Coding on Intel MIC co-processors (XEON Phi)
Now that Stampede is in production mode, we have access to the new
(old?) fanciness of the Intel co-processors - MIC (pronounced Mike). This is
a card that contains roughly 60 cores (Stampede has a special 61 core version,
retail cards will have 60 cores). These cores run at 1.1 GHz but are capable
of processing multiple operations every clock-cycle, thanks to the 512 bit SIMD
registers. Here are the things to keep in mind for coding on the MICs:
- Compiler has to be icc. MIC binaries can be produced by using -mmic flag on the
compile command-line. Note that native CPU binaries can not be run on the MICs (and vice-versa).

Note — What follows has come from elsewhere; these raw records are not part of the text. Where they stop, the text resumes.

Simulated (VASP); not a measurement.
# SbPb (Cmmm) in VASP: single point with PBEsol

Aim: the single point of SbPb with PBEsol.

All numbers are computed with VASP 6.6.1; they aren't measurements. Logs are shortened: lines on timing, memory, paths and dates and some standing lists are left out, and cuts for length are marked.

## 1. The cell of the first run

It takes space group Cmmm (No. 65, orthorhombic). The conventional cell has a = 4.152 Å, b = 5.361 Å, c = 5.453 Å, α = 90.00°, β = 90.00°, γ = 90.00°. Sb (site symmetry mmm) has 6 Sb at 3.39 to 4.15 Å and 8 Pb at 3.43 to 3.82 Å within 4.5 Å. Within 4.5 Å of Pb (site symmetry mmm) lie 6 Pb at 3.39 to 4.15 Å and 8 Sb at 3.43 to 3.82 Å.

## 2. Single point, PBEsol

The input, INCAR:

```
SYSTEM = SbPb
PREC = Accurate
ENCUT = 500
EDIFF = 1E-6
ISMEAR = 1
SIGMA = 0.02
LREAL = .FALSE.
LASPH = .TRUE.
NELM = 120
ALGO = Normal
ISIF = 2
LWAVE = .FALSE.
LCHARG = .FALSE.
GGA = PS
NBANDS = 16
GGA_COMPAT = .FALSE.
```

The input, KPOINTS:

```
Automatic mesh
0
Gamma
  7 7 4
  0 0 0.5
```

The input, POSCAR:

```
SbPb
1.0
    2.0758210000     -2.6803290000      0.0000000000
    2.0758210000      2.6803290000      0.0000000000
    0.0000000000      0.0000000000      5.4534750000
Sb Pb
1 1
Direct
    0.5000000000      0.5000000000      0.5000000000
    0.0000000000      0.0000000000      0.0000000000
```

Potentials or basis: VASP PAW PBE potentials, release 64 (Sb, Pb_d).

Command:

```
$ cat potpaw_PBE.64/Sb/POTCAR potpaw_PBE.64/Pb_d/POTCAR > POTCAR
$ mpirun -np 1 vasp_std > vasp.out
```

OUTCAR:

- Memory stride is important, declare arrays as x[N], y[N]. (Normally, you might use structures
to encapsulate the data but these structures will reduce performance.)
- For hybrid programming, data needs to be copied over to the MIC. However, only bit-wise copy-able
data is allowed to be copied over; i.e., in certain cases structures may have to be unpacked into
individual fields and then copied over (and re-assembled manually, if desired).
- Openmp seems to be the easiest way to harness the MIC. Check out this
presentation. In
particular, look at page 26 for the optimal way to offload task on to the MIC. According to the workshop
I attended at TACC, pthreads will not work for offloading to the MIC since the MIC libraries are different;
openmp is aware of the different libraries and picks the correct one depending on the execution core.
emcee on TACC Stampede
Here are a few things I found out about using emcee (
emcee link)
Loadbalancing emcee
- By default, the MPIPool class in emcee does not have any load balancing. This is not much
of a problem if the variance between the run-time of the walkers is small; however, when
the runtimes vary wildly, then load-balancing can become an issue. I re-factored some
of the code from here
and added a loadbalancing option (set to False) by default. Download this utils.py
and replace the emcee utils.py, build emcee again and you will be all set.
-
While on the topic of load-balancing, if you have a sense of run-time based on one (or some) of your parameters,
then you can improve load-balancing further by sorting the tasks in descending order of expected runtime. Note
that you should sort in descending order of runtime, i.e., most expensive evaluations should come first. You can
pass this runtime sorting routine as an argument when you instantiate the EnsembleSampler class. The code
you will need to get this functionality is ensemble.py. An example to benchmark
these loadbalancing routines is loadbalance.py (for benchmarking over MPI).
Using these loadbalancing options improved runtimes by 20-30% typically. YMMV.
Note: The runtime sorter will also improve the run-time scaling even without loadbalancing.